Friday, June 6, 2008

Ratings Agencies Screw-Up & Get Paid Anyway


With all the economic trouble that has resulted from the sub-prime debacle, a great deal of attention was paid to the ratings agencies that awarded high ratings to the debt instruments that later collapsed. In its investigation of the factors that led to this collapse, the New York Attorney General, Andrew Cuomo, also began an investigation into the credit ratings agencies themselves and a settlement in that investigation was just reached between the state and both Moody's and Standard & Poor's. That settlement, however, may leave some investors scratching their heads.

As usual, of course, no one admitted any wrongdoing. You may recall that I previously wrote that Moody's was quick to suggest that a computer bug had caused the ratings to be inflated in certain situations and it never assumed any of the blame otherwise. What is interesting about the settlement, however, is that it may mean greater revenues for these ratings agencies going-forward - yes, more money! The reason, however, actually makes sense.
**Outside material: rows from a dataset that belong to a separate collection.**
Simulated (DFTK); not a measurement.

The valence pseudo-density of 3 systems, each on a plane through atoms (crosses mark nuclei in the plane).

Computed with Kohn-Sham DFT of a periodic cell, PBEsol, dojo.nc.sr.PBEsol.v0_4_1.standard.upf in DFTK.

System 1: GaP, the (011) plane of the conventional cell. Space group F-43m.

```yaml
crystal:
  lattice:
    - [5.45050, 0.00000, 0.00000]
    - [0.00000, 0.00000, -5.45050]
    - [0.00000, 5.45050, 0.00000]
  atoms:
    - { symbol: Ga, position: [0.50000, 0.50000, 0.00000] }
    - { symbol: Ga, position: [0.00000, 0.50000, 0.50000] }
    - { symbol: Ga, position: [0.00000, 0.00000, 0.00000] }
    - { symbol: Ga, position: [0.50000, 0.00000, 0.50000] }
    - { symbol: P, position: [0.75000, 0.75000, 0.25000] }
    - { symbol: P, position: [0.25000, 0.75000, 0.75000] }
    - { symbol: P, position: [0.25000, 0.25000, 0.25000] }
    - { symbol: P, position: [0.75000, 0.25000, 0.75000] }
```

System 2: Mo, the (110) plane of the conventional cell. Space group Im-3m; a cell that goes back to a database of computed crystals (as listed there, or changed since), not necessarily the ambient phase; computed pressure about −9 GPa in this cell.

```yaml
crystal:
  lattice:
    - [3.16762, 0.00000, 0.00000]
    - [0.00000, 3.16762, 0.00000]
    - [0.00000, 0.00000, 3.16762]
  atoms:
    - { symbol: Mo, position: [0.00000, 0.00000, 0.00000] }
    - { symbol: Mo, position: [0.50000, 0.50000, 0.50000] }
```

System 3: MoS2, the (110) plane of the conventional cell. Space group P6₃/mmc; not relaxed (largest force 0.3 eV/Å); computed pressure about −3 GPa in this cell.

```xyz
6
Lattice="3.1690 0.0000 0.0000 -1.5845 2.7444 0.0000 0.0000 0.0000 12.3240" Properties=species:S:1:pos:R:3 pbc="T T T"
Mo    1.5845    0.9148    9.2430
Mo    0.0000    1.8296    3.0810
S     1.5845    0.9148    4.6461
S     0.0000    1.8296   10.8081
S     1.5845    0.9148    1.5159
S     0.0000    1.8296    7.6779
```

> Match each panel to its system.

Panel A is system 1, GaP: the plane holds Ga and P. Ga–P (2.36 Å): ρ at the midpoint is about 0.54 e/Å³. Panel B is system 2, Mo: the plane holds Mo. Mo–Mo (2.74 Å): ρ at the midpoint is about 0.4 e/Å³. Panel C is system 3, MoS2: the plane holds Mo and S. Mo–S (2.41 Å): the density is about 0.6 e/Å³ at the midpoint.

It all comes down to incentives. Just as the top CEO's have a large part of their total compensation packages tied-up in stock options that align their interests with the performance of the company's earnings (that, of course, is a whole other story), the ratings agencies will be paid for initial analyses and assessments performed on new sub-prime issues. Currently, prior to the new rules, the ratings agencies were paid only if they were ultimately selected by the issuer as the final, official, ratings agency. This approach, of course, incentivized the agencies to give better ratings than they might have otherwise in order to win the business. Being able to earn some cash regardless of their ratings, therefore, should make them more willing to speak the truth ...of course, I'm not saying that they haven't been doing so in the past... you understand, right?